Conventional Sea Defences
Seawalls are intended to protect the coast but reflect storm waves so efficiently that their foundations can be undermined. Reflected waves interact with incoming waves, resulting in scour of the seabed material in front of them. This is washed away, eventually undermining the wall. The only alternative to a wall is a beach, bringing us to beach replenishment as another remedy.
Intact sea wall at Happisburgh, Norfolk, UK
Failed sea wall at Happisburgh, Norfolk, UK
Beach Replenishment has become a fashionable alternative to hard defences, especially as beaches are only now being recognised as the best defence against coastal erosion.

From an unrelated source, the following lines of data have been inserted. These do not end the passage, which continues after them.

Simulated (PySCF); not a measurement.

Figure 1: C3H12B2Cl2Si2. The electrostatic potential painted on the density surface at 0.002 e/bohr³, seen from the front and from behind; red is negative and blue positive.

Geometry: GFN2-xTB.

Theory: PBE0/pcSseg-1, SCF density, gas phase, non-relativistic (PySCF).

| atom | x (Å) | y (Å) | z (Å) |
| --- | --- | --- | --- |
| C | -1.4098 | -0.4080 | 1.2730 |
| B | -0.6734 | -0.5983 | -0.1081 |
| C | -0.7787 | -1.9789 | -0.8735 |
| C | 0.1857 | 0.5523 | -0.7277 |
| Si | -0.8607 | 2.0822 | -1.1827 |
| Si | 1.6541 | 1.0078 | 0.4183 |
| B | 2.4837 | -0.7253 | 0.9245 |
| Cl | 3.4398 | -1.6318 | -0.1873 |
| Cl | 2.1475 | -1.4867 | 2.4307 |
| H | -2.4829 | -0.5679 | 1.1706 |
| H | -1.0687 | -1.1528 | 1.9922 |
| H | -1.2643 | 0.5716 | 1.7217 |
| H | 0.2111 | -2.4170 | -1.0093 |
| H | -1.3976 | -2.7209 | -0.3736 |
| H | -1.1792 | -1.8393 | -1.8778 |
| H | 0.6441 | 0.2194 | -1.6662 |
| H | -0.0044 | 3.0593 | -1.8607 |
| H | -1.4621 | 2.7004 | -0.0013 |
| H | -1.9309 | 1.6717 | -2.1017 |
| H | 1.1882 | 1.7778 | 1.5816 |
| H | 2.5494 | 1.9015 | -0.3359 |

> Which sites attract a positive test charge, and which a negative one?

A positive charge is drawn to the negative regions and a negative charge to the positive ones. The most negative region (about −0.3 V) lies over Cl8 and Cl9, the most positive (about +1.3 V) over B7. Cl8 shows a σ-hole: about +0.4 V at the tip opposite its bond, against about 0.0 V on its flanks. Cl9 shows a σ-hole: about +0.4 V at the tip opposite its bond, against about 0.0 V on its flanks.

Nevertheless, the main problem with un-supported replenishment is that sediment newly dumped on the shore creates an unnaturally steep beach profile. This is more typical of offshore bars rather than beaches. It encourages waves to be reflected (rather than gently dissipated) at the face of the replenished sandbank, which is then swept down coast more quickly than prior to this process.
The result of this is that frequent (often annual) replenishment is needed, entailing a considerable ongoing expense.
The diagram in the top of the next column shows why the replenished beach erodes so quickly.
Typical cross-section through replenished beach
Beach replenishment at New Jersey, USA
Groynes are, in their basic form, straight walls perpendicular to the shore that are intended to trap sand and prevent it from being carried along the coast.
Although groynes reflect waves in a way that sweeps sediment to the shore on their exposed side, the same is not true of the sheltered side. It is on this side that any wave induced drift must exit the groyne cell, leading to a rip current able to sweep sediment away. Although this is concentrated on the sheltered side, in the event of a storm it can flush all the collected sand well out of reach of the groyne system.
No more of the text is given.